The largest difference is that Mill in intended to be a commercial product and so must adapt to commercial realities. Thus (for example) we must use commodity memory, so Wavescalar processor-in-memory techniques are off the table.
The classical problem with dataflow, since the MU-5 days, has been the match-box where retiring operations are matched with those awaiting arguments to mark them as ready for issue. The match-box is functionall the same as the scoreboard or similar device in a OOO. The matchbox is in effect a CAM, and multi-hit CAMs (a single retire can enable arbitrary numbers of other operations) scale lousy, which is in part why OOOs don’t have more pipelines. One-or-none CAMs, like in caches, scale fairly well but multi-hit has been a problem.
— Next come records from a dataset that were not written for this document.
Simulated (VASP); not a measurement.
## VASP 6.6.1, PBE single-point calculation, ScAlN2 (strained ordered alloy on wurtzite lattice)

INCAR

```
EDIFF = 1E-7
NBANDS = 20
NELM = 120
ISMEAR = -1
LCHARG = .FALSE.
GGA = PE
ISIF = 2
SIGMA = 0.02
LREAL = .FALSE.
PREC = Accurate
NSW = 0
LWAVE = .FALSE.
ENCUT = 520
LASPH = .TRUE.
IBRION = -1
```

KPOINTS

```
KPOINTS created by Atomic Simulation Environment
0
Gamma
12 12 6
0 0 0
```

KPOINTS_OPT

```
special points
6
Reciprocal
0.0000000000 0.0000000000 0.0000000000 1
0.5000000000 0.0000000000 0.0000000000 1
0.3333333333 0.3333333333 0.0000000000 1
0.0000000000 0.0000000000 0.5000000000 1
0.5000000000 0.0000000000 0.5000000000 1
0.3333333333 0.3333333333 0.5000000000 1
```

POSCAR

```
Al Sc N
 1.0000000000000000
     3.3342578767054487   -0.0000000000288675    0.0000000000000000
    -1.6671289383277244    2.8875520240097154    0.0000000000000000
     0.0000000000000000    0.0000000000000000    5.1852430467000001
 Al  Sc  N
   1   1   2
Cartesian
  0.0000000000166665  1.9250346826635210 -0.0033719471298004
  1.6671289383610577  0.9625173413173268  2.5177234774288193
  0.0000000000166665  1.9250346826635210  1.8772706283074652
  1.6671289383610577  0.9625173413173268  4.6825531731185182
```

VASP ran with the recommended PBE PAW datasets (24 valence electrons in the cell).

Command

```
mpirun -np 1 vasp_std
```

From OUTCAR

These research machine attempted to get around the match-box problem by changing the granularity of the match: from single operations (as in the MU designs) to whole subgraphs, where the subgraph was located by a compiler. You still have multi-hit, but if the subgraphs are big enough to keep the FUs busy for a few cycles your required match rate could drop low enough to handle the multi-hits. That was the idea, anyway.
However, that calls for a smart compiler to isolate the subgraphs. Research has shown that the average local ILP (i.e. what a dataflow needs) is 2; Mill phasing gets that to 6 essentially by overlapping instructions, but it is still a very small number for the kind of massive machines these projects anticipate. However, research also shows that there is very high remote ILP available; 10k instructions and more, far more than will keep a machine busy. The problem is that languages and programs make it very hard to isolate subgraphs that are spread far enough over the program to pick up the remote ILP.
I personally have long felt that dataflow machines are well-worth re-exploring using modern fabrication tech; the MU-5 was from the discrete-component generation. If I worked in academia that’s where I would put some of my research effort. But the Mill’s goal is to sell chips, not sheepskins, and so we must content ourselves with the available local ILP in unchanged codes written in unmodified languages. So no Mill will give a 1000X performance boost the way a dataflow might if the problems could be fixed.
In some pipelinable loops we can get 20X performance, but over the breadth of general-purpose code we are happy to see 5X average, because there’s just no more there regardless of how many function units are present in the hardware. A good OOO can also see better-than-two ILP, although because they do it at runtime they suffer by the limited number of instructions they can keep in flight and match for issue; scaling again. Still, a high-end OOO can see the same ILP numbers our lower-mid-range sees, and in that performance region we must compete in power and area. Only in the higher end do we have performance headroom that an OOO cannot reach.